But with baseball's general managers meeting about 45 minutes from his house, the Tampa Bay manager drove over to visit with the Rays' Andrew Friedman about the team's needs for next season.
Maddon is getting married this weekend, less than two weeks after the Rays lost the World Series to Philadelphia in five games.
"Andrew's going to be at the reception, but I don't want to talk about this stuff on Saturday," Maddon said with a grin. "During the season we talk nearly every day. He's left me alone for a couple of days, but now that the meetings are underway, we're going to talk about some stuff."
Next Monday, Maddon and his second wife, Jade, will begin a honeymoon that includes stops in Italy, the Czech Republic and Germany. Maybe then he'll get a chance to unwind from a whirlwind season that put him in the national spotlight for the first time.
"I'm hoping to be recognized in Europe, because that would truly indicate that the Tampa Bay Rays have arrived on the continent," the 54-year-old Maddon said. "That was one of my goals prior to the season."
Maddon said he would love to place a Rays cap on the head of the statue of David.
"My main objective is to see somebody wearing Rays gear," he said. "So in one of those places, I want to see somebody wearing some form of it. And I shall take a photograph. I'll ask that person to pose."
Maddon prefers to stay detached from the financial end of things and leave those decisions to Friedman, team president Matt Silverman and controlling owner Stuart Sternberg.
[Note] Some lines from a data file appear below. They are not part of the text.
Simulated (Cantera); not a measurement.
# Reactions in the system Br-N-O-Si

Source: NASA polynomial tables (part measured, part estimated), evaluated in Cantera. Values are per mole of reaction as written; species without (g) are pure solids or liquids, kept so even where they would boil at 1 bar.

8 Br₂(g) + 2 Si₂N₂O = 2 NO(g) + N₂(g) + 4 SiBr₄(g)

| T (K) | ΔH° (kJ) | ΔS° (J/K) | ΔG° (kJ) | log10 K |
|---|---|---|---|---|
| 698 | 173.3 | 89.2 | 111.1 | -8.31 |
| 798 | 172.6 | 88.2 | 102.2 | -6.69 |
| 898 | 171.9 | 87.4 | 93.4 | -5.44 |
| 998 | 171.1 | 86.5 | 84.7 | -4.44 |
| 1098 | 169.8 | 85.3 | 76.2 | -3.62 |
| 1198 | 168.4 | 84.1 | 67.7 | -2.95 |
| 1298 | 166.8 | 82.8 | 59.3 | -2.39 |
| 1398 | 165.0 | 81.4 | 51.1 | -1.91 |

"As I've said from the very first day, I've never been concerned about our payroll," Maddon said. "That's not my concern. I think the core group that we have there right now, it's a wonderful situation for us. But that's not to say that we don't have to get better, because we do."
The Rays' top priorities are to settle their bullpen, find a regular right fielder and add a starting pitcher.
"Whatever we're willing to spend, we'll spend. And I know we're going to spend in appropriate ways," Maddon said. "I mean, I think we research things very well. We're looking for a right fielder, specifically, and he may cost some money. But regardless, I know that going into the next camp, we're going to have things drawn up the way we want them and we'll move on from there. Andrew and I are very much in tune and we share similar philosophies."
With one of the smallest payrolls in the game, the Rays have sent a message to the rest of the sport that building a successful team isn't impossible for clubs that can't compete financially with all the others.
"If I was on the other side of it, I would think it would present hope in the sense that it can be done," Maddon said. "I just think it presents a different light overall throughout the industry. Definitely it gives you some ideas on how to do it."
"We'll find out. I mean, I'd like to believe it won't," Maddon said. "The one thing I've always felt -- and I might be naive -- is that if you nurture a particular situation regarding relationships at a very young age, that you may have a better chance to keep a group of players together.
"I mean, as these guys continue to do well, they're going to require more money to keep them together, or just to satisfy their own personal situation. We'll find out, but I'd just like to believe that relationship building matters."